The James Bond movie franchise celebrated its 50th anniversary in style back in 2012, when the Sam Mendes directed Skyfall earned some of the best reviews in the series and became the first 007 adventure to make $1 billion at the global box office (without 3D surcharges even). As one might expect, the fact that Mendes returned to the director's chair for the followup, this year's Spectre, only added to the anticipation fans have for the upcoming film, considering that many of them enjoyed his take on the MI6 mythos and are curious to see what he has in store.

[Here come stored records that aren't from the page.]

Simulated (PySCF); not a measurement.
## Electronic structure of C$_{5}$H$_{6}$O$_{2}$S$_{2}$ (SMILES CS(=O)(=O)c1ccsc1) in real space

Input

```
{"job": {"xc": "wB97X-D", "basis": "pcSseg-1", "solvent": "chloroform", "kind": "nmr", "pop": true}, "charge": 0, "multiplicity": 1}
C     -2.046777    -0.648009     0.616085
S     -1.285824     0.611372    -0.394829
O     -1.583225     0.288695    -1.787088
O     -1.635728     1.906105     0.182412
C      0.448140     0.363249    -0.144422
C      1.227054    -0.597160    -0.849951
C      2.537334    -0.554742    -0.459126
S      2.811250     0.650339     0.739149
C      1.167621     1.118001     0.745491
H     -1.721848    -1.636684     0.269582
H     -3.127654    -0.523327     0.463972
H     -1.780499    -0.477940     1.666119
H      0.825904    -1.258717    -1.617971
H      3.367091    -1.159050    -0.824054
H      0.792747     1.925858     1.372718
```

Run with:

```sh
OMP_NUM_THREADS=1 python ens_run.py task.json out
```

By all accounts, we should be in for another thrilling Bond movie when Spectre premieres, but there will probably be an undercurrent of bittersweetness to the affair. Even though he was previously rumored to be attached to helm the untitled Bond 25, Mendes has recently come out publicly to say that Spectre will likely be the last 007 movie he makes.
In an interview with BBC Radio, Mendes stated that although he has had a great experience making his two Bond movies, the time has come for him to step away from the franchise and let someone else take the reins:
"It feels almost, even though we’ve just finished shooting it, like one big experience and it was a fantastic life-changing thing. It really is more a lifestyle choice than a job. I don’t think I could go down that road again."
Those who have been following the development of Spectre from the beginning know that Mendes almost didn't return for this fall's outing before finally signing on. The director was influenced by his feeling that he hadn't yet completed the entire Skyfall story with his first Bond flick, and this project offered him the opportunity to build upon the characters and themes he had introduced. If the teaser trailer is anything to go off of, there's plenty of connective tissue between Mendes' two Bond movies, and ideally they will work in harmony to tell a multi-pronged narrative that's captivating on a number of levels.
Mendes' impending departure may be a sad reality for fans to consider, but it is easy to understand where he's coming from. Calling the shots on a massive tentpole (particularly one like Bond) can be a grueling task for even the most dedicated and enthusiastic directors. In addition to the "normal" shooting schedules for Spectre, Mendes' team also had to deal with the film being hit by the infamous Sony hacks last year, which probably was none too pleasant for those involved. As much love and admiration he has for the character, Mendes probably wants to step away and recharge his batteries before focusing on something new (a la Joss Whedon after Avengers: Age of Ultron).
One of the silver linings here is that James Bond is not a film franchise that's defined by the singular vision of one filmmaker. For more than five decades, the series has seen a number of directors step in to put their own spin on 007, which has kept the movies fresh after all these years. Mendes leaving simply opens the door for another talented helmsman to oversee Bond 25 (which will be a landmark occasion in its own right), and fans are already probably dreaming about names like Christopher Nolan operating behind the camera. Daniel Craig's tenure as the iconic spy has been one of the series' most successful, so whichever studio distributes the next film will want to keep that momentum going by hiring someone just as skilled as Mendes and seemingly end Craig's run with a bang.
Spectre will be in U.S. theaters November 6, 2015.